33 rpm (Underworld) 33 rebellions per minute
"I get my kicks on channel six"
1994
Underworld, DUBNOBASSWITHMYHEADMAN
In short review, Underworld have built an entire style around Saint Etienne's FOXBASE ALPHA instrumental "Stoned To Say The Least", which I've been hoping was possible for a long time. I realize that for a latticework of sequenced, quanitized electro-blips, I should be comparing Underworld to peers like Meat Beat Manifesto and Leftfield, but I'd much rather compare them to somthing that doesn't numb and bore me, even if it's by a band that quickly evolved into a cheesy lounge-pop act.

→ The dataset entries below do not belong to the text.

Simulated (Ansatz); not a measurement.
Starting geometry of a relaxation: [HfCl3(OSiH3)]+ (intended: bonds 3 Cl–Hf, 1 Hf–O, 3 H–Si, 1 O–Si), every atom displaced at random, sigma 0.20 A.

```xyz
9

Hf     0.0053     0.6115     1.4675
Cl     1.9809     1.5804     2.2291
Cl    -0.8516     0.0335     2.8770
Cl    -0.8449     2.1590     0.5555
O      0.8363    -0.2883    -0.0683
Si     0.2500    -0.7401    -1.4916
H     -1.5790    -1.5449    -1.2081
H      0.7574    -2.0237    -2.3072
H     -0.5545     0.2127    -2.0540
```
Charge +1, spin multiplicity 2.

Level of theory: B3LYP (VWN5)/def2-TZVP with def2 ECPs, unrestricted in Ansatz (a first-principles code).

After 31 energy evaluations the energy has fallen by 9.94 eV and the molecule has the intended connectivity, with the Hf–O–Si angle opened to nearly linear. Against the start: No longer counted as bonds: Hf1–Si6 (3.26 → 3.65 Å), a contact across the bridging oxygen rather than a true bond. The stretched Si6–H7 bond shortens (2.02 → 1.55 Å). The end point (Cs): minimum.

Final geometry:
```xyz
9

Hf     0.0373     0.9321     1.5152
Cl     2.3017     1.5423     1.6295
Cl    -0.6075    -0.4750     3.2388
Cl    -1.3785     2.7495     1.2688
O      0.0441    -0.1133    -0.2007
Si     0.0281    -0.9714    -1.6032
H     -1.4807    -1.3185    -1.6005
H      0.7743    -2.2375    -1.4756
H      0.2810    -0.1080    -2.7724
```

One of the key variables in any work of what is, essentially, minimalism, is "What is the pace of change, of invention?". Your idea of what is a proper pace may not equal mine, and mine doesn't seem to reward maximal invention (DUBNOBASSWITHMYHEADMAN probably supplants Eat Static's SCIENCE OF THE GODS and D.J. Vertigo's ASYMMETRY as my favorite rave record despite being less inventive than those two). Underworld's, though, unlike too much electronica, does at least have a pace I can detect with no effort. It is layered music, so most of the sounds -- bass thumps, different bass thumps, other bass thumps different from that, mothership bleeps, the throat-clearings of waterlogged vacuum cleaners, a repeated riff on "Mmm Skyscraper I Love You" that brings to mind the human skeleton being used as a xylophone -- will play, or at least reappear regularly, for many measures at a time. Each measure will generally bring some slight modification, usually adding something to the mix. A couple of times per eight-minute song there will be a major intstumental drop-out that leaves the song in new and semi-recognizable form. While waiting for new sounds, I find myself adjusting my ears to catch all the constant little games of shifting volume, stuttered emphasis. It should be dance music, because the steadiness is perfect for that, but I find the effect more hypnotic than invigorating. Someone with objectively worse hearing would find the same songs utterly monochromatic for minutes a time. Someone with better hearing than mine, I suppose, would find interesting action even at the all-percussion slough of "Spoonman".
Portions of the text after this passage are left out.